Code letters or ship's call sign (or callsign) were a method of identifying ships before the introduction of modern navigation aids and today also. Later, with the introduction of radio, code letters were also used as radio call signs.
In 1857, the United Kingdom sponsored the Commercial Code of Signals for the Use of All Nations at Sea, which introduced four letter flag signal codes to identify individual ships. The Commercial Code of Signals, c. 1900, was modified to become the International Code of Signals. By the 1860s, individual ships were being allocated code letters in the United States and Europe. From 1874, code letters were recorded in Lloyd's Register as part of each individual vessel's entry in the register. Generally, code letters allocated to a ship remained with that ship, although there are known cases where new code letters have been allocated following a change of port of registry or owner. Code Letters were sometimes reallocated once a ship had been struck from the register, but no two ships bore the same code letters at the same time. With the introduction of radio for communications, code letters were used also as radio call signs.

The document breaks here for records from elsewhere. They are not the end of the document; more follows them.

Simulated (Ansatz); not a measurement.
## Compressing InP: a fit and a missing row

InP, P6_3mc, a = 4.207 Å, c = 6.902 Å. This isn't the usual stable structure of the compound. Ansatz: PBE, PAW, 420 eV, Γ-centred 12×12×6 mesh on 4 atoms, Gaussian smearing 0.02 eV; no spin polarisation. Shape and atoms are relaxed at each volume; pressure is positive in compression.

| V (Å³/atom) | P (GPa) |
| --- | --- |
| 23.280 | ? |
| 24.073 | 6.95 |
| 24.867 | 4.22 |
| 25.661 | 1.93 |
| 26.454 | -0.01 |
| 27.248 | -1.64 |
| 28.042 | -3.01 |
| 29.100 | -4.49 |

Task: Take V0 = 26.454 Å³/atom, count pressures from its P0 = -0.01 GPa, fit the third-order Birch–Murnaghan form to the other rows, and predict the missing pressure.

Code letters used the twenty-six flags that represent the letters of the alphabet, plus the ten flags that represent the digits 0 - 9 also have been used. The substitute flags have not been used for call signs.
Each flag has own name. If the ship's call sign is "3EJH2" (Panama Flag) the seamen never say "Three E J H Two". They say "Three Echo Juliet Hotel Two" to avoid misunderstanding as every country seamen have own pronunciation of letters and during speech over radio letters can be inaudible.